Changes Afoot with Industry 4.0
For some time we’ve reported on the foretasted changes expected within the industry. In preparation, there have been a growing number of changes in the areas of education, industry, and government. In each of these sectors, key players are working together to find ways to ensure manufacturing remains relevant and profitable.
One manufacturing technology that’s been highly touted is additive manufacturing or 3D printing. Until recently, 3D printing was largely viewed by the masses as a technology that was highly specialized and as a result very expensive. With this level of expense in mind, it’s reasonable to think that many people might have a hard time seeing how this technology was meant to play a critical role in the newest wave of manufacturing.
The kick-off for this next level of manufacturing recently went mainstream with the opening of the first 3D factory on May 5, as reported in Fast Company magazine. The facility, owned by UPS, offers 3D printing services in 100 locations in six markets across the United States. The 3D services are designed to meet the demands of small business customers. Printer abilities include making prototypes, one-of-a-kind items, complex parts and custom accessories.
3D printing is one element of what is being called Industry 4.0 by manufacturers in Japan, Germany and the U.S. This is considered the newest touch point in the industrial timeline that previously included the adoption of steam power, electricity, automation, and now the integration of sensors in manufacturing. The use of sensors is projected to provide benefits the form of less equipment to replace and improved labor effectiveness. For example, robots will be able to quickly scan and reject poor materials and reduce time-consuming labor processes through the use of 3D technology, augmented reality, data science and analytics.

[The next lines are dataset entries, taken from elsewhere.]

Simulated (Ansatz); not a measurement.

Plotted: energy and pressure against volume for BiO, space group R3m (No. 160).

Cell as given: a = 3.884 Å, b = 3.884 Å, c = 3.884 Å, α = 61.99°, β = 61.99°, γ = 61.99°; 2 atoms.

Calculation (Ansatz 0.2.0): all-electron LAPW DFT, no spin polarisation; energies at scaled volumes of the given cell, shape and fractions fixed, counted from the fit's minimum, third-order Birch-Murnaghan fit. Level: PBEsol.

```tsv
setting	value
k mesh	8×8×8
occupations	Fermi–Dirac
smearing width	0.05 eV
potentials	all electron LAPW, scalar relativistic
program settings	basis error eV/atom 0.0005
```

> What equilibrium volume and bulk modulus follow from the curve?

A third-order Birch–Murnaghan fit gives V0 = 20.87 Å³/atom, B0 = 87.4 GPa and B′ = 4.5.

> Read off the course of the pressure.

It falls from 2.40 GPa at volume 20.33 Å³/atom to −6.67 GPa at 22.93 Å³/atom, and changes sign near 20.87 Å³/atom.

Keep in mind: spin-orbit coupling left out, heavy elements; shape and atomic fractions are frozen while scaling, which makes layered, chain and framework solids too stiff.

Additional 3D Printing Uses
- Architectural models
- Engineering parts
- Functional prototypes
- Acting props
- Fixtures for cameras
Welcome to the Fourth Industrial Revolution
It goes without saying that putting the elements of Industry 4.0 into practice will require the ability to customize a part or solution that’s unique to the needs of each customer. At Cleveland Deburring Machine Company we believe in the power of teamwork between our customers and the companies with which we’ve created critical application alliances over the years. At CDMC, each job begins by connecting on a technical level to determine which kind of deburring is best for the customer based on the part(s) that need deburring. From there it’s easy to tell if the solution is a standard machine or if a custom model is necessary.